The draft languages framework, due to be published in September, will give 11-year-olds the chance to reach the same standard as they do in other subjects.
Languages are not compulsory in primaries but Charles Clarke, Education Secretary, has said he will consider making them mandatory if schools drag their feet. He is adamant that language learning is not just seen as a bolt-on - the National Languages Strategy has already criticised schools for relegating it to after-hours and lunch clubs.
In Wales, around 117 schools are taking part in a three-year pilot of French and German lessons for primary children. CiLT Cymru, the centre for languages, which is running the pilots, says there has been an enthusiastic reaction from pupils, parents and teachers. But it fears Wales is failing to make the most of its bilingual advantage. The Welsh Assembly has no plans as yet for a national roll-out of the pilot programme, and has rejected calls from CiLT Cymru for initial teacher-training courses in primary modern foreign languages. Such courses have been running in England for three years.

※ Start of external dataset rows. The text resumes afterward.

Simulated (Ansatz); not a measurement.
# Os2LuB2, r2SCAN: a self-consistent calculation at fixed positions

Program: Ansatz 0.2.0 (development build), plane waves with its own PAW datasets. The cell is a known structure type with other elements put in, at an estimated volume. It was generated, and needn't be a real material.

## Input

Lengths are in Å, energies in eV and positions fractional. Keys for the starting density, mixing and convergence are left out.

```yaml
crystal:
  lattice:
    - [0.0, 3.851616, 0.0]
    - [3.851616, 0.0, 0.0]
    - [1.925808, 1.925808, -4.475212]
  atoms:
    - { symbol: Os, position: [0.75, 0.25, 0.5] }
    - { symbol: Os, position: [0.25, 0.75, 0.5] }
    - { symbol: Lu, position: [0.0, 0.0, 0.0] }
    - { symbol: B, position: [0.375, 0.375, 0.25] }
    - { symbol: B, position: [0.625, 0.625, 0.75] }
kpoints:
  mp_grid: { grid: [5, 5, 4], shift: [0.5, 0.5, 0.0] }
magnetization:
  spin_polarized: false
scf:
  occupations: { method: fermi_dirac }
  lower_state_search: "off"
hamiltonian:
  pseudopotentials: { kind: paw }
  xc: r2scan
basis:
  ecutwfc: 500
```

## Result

The draft key stage 2 modern foreign language framework for England outlines goals for each year group in four areas: oracy, literacy, knowledge about language and intercultural understanding. But Chris Davis, of the National Primary Headteachers' Association, said: "Finding an extra hour a week will be difficult, but as the emphasis on the core curriculum subjects is relaxed there may be more opportunity."
A 2002 TES survey found that to introduce languages half of heads would cut time from humanities subjects.